You can also combine it directly with the draw function, you just need to wrap around parentheses otherwise help will show you the documentation for draw:

? (draw 100x100 [pen green fill-pen linear yellow green box 0x0 100x100])

Taking screenshots

You can use the to-image function on a face object to create a screenshot of the face. What you might not know, is that the system object which contains a lot of useful information about the computer your application is running on, also contains a field view which is an object with another field screens.

This screens field is a list of monitors attached to the computer, and when you write system/view/screens/1 for example to get the first screen, a face object is returned.
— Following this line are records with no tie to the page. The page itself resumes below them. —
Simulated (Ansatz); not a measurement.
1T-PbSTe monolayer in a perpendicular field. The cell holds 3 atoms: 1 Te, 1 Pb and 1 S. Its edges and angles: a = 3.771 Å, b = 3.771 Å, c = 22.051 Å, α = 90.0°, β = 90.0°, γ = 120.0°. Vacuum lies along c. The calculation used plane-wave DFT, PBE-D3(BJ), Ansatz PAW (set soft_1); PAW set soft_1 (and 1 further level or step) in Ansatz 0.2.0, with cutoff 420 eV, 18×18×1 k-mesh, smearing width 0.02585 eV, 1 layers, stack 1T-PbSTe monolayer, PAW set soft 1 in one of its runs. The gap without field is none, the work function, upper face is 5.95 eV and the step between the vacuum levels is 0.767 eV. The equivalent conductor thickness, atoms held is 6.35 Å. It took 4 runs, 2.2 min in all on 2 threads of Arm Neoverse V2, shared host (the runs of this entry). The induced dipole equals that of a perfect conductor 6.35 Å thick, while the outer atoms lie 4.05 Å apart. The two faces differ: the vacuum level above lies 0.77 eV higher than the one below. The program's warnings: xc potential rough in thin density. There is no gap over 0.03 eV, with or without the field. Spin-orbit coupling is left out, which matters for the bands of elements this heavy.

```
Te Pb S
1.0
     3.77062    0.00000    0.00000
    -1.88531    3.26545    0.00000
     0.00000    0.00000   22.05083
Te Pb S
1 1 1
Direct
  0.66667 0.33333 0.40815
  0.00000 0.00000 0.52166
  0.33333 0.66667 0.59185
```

You can use this face object to get the desktop resolution of the user’s computer (system/view/screens/1/size), but since it is a face object, you can also use the to-image function on it and thus create a screenshot with just a single line of code, so writing a screenshot app becomes trivial:

view [
	i: image 400x300
	return
	button "Screenshot" [
		i/image: to-image system/view/screens/1
	]
]

Maybe at some point you’ll be able to do the same with video, to easily write screencast software.

Passing a function as a value

Let’s say you define a function sayhello:

sayhello: function [name [string!]] [
	print ["Hello, " name "!"]
]

And now you want to save this function to another variable or pass it as a value to a function. You can’t just write newvariable: sayhello, because then Red shows you an error that sayhello is missing its argument because it tried to call the sayhello function. To get around that problem, you can quote the function name: 'sayhello. But that returns not the function itself but something called a lit-word!. The function get takes such a lit-word! and returns the function associated with it:

newvariable: get 'sayhello

You can also use a shorthand for this by just prepending a colon to the function name:

newvariable: :sayhello

Dialects

Parse can be used to create dialects, for example:

rules: [
	any [
		'log set arg string! (print arg) |
		'dialog set arg string! (view [area arg])
	]
]

This block of “rules” for the Parse dialect, Rebol’s (and Red’s) much more powerful replacement for the concept of regular expressions, lets us do something like the following:

parse [
	log "Hello"
	dialog "World"
] rules

We created our own mini language where writing log followed by a string! outputs it on the screen, and writing dialog followed by a string! shows the string! in a GUI text area.

But how does it work? There are three important concepts used in this example.

First, we have the word “any” which matches 0 or more of whatever comes after it (in this case a block!) OR ( using the | operator) something else. Using that, we can create a list of commands our mini language, or dialect as Rebol and Red call it, understands. Instead of any you can also use “some” which matches 1 or more of the following, or directly input a number. So the number 3 matches 3 of whatever comes next.

Looking at an entry in the any block closely shows us that we are trying to match a word and then it’s followed by “set arg string!”. Read that as set variable to something. So “set arg string!” sets the variable called arg to whatever follows it, which in this case is a string!. We could have written pair!, url!, file! or any other datatype the language recognizes. And we can set multiple variables to give our command multiple parameters.

The third and last concept used in the example is the instruction in parentheses. These instructions get executed while our rules block is parsed.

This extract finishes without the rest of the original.